We continue to see strong performance by our natural and organic snacks. First half retail sales for LÄRABAR, all-natural fruit and nut bars, increased at a double-digit pace. And we gained market share in the health and nutrition bars category. In January, we're adding a cappuccino flavor to the LÄRABAR lineup.

Our new Food Should Taste Good business is also doing great. We’ve focused on expanding distributions for these great-tasting snacks. Fiscal year-to-date shipments are up double digits. By leveraging General Mills sales and supply chain, we expect continuing distribution gains for this business over the balance of the year.

Across our U.S. retail business, we have strong levels of marketing and in-store merchandising supporting our brands. As we have discussed with you before, our spending this year is weighted toward in-store merchandising. This promotional support is designed to drive awareness and trial for all of our new products, and we've sharpened our merchandise price points for certain product lines based on competitive merchandising levels in those categories. These actions are working for us.

Our U.S. advertising expense is below strong year-ago levels through the first half, and we now expect our media expense to be down for the year in total. This is due in part to this year's tactical shift on merchandising. It also reflects ongoing cost discipline, which helps us lower media expense while maintaining very competitive media pressure against the consumer. In fact, as we look at Cantor-measured media spending across our U.S. categories over the latest 12 months available, our tracked advertising dollars are up and at a rate well above the 1% growth in ad spending across our categories overall.

So our share of voice with the consumer has been growing. Across all of U.S. retail, we're launching over 100 new products in 2013, but it's not just quantity that matters. We're excited about the quality of our new product lineup. So we like our prospects for growth in U.S. retail over the balance of 2013.

With that, let me wrap up my overview of General Mills' U.S. retail business. We're encouraged by the recent trends we see in the operating environment. Across the U.S. food and beverage industry, volumes have improved as pricing has moderated. We have terrific product innovation in market, and we're supporting our brands with strong levels of in-store merchandising, advertising and other consumer-directed marketing. We're on track to meet our low-single digit sales growth target in 2013 and are continuing HMM initiatives and cost management discipline of protecting our margins. So we expect our operating profit to grow faster than sales for the year.

Thank you for your time this morning. I will now pass the microphone over to Ken.

Kendall J. Powell

Thanks, Ian, and good morning, everyone. You just heard Ian describe some of the product innovation and marketing efforts we have underway in U.S. retail. And I want to give you now an update on the other 2 segments, starting with Bakeries and Foodservice.
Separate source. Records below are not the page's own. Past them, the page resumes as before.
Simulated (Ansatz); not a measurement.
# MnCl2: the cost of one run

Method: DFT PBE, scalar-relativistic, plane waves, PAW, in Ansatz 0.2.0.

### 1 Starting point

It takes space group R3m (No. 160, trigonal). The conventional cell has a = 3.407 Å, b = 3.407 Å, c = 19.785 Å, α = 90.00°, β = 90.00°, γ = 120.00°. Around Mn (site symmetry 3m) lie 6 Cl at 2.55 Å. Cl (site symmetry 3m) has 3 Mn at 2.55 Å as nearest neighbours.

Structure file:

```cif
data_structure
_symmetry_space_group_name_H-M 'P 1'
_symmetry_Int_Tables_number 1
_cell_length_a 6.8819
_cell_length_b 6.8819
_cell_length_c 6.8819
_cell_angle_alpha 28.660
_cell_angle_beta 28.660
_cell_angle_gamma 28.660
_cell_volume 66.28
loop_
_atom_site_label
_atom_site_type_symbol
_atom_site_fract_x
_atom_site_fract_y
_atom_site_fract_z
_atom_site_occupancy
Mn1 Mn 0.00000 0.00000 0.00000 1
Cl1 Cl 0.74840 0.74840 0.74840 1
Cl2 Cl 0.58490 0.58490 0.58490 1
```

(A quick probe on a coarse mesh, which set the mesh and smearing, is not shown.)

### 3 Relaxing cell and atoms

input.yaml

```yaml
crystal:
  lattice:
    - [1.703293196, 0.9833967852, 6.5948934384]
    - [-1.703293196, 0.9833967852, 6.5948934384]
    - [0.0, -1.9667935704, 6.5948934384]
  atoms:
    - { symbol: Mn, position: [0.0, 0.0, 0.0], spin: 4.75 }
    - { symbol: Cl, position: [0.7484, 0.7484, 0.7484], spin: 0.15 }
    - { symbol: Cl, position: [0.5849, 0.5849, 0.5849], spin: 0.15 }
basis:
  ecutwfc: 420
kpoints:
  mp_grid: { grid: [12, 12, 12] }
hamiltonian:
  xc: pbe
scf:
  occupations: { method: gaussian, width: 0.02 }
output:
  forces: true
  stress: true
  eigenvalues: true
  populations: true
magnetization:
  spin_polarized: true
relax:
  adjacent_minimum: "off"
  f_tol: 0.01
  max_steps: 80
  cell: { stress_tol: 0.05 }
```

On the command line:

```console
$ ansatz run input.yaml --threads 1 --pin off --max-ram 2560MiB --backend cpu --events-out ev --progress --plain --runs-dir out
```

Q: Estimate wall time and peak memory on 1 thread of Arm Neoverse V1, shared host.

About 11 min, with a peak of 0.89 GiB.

As you can see on Slide 34, net sales for this segment are down 2% through the first half. That's primarily due to negative price realization. We had lower bakery flour prices in the first half. However, first half operating profit is up 18%, driven by lower wheat costs in our cost of goods, favorable mix and grain merchandising earnings. This 18% profit growth builds on a strong track record of earnings growth for this segment.

Over the past 5 years, segment operating profit has grown at a 14% compound rate. Grain merchandising activities have played a part, but primarily, this growth reflects our strategy of focusing on the most profitable products in the fastest-growing foodservice channels, and we continue to follow this winning strategy in fiscal 2013.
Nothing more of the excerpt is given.